As the US government ponders a strategy to deal with threatening asteroids, a dramatic explosion over Indonesia has underscored how blind we still are to hurtling space rocks.
On 8 October an asteroid detonated high in the atmosphere above South Sulawesi, Indonesia, releasing about as much energy as 50,000 tons of TNT, according to a NASA estimate released on Friday. That's about three times more powerful than the atomic bomb that levelled Hiroshima, making it one of the largest asteroid explosions ever observed.
However, the blast caused no damage on the ground because of the high altitude, 15 to 20 kilometres above Earth's surface, says astronomer Peter Brown of the University of Western Ontario (UWO), Canada.
Brown and Elizabeth Silber, also of UWO, estimated the explosion energy from infrasound waves that rippled halfway around the world and were recorded by an international network of instruments that listens for nuclear explosions.
The explosion was heard by witnesses in Indonesia. Video images of the sky following the event show a dust trail characteristic of an exploding asteroid.
Sudden impact
The amount of energy released suggests the object was about 10 metres across, the researchers say. Such objects are thought to hit Earth about once per decade.

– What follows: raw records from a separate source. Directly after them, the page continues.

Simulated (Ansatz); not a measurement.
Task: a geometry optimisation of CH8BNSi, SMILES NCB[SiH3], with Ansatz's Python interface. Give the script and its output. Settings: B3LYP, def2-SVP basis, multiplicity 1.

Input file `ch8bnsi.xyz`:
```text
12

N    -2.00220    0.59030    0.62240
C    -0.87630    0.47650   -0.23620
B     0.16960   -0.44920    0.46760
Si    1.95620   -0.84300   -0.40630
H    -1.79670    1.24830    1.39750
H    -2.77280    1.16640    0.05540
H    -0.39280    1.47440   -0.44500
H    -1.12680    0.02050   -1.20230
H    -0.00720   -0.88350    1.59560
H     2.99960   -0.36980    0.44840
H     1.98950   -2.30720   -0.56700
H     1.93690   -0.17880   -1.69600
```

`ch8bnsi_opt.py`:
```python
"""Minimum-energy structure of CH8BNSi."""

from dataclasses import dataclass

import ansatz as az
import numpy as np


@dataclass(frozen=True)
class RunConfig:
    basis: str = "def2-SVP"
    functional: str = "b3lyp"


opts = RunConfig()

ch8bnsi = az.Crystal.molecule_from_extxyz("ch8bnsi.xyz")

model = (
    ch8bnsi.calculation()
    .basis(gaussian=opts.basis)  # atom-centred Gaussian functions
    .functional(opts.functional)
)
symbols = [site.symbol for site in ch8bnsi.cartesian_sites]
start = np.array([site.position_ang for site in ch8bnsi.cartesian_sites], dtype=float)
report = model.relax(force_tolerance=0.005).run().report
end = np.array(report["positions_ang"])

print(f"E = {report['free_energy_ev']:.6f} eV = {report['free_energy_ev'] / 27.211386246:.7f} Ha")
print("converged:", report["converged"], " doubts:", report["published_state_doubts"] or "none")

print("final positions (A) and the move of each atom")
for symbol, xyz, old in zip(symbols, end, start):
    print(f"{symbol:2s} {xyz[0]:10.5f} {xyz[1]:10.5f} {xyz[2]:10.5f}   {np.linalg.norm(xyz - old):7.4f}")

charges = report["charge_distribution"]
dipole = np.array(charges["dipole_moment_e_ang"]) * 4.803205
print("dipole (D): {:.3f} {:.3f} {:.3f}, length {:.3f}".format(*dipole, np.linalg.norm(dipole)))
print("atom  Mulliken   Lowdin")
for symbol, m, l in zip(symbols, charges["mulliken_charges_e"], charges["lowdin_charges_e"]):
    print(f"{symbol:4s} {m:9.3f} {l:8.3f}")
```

No telescope spotted the asteroid ahead of its impact. That is not surprising, given that only a tiny fraction of asteroids smaller than 100 metres across have been catalogued, says Tim Spahr, director of the Minor Planet Center in Cambridge, Massachusetts. Yet objects as small as 20 or 30 metres across may be capable of doing damage on the ground, he says.
"If you want to find the smallest objects you have to build more, larger telescopes," says Spahr. "A survey that finds all of the 20-metre objects will cost probably multiple billions of dollars."
The US Office of Science and Technology Policy, which advises the White House, must develop a policy to address the asteroid hazard by October 2010 under a deadline imposed by 2008 legislation. It is likely to be influenced by a report from the National Research Council on the asteroid problem, which is expected by year's end.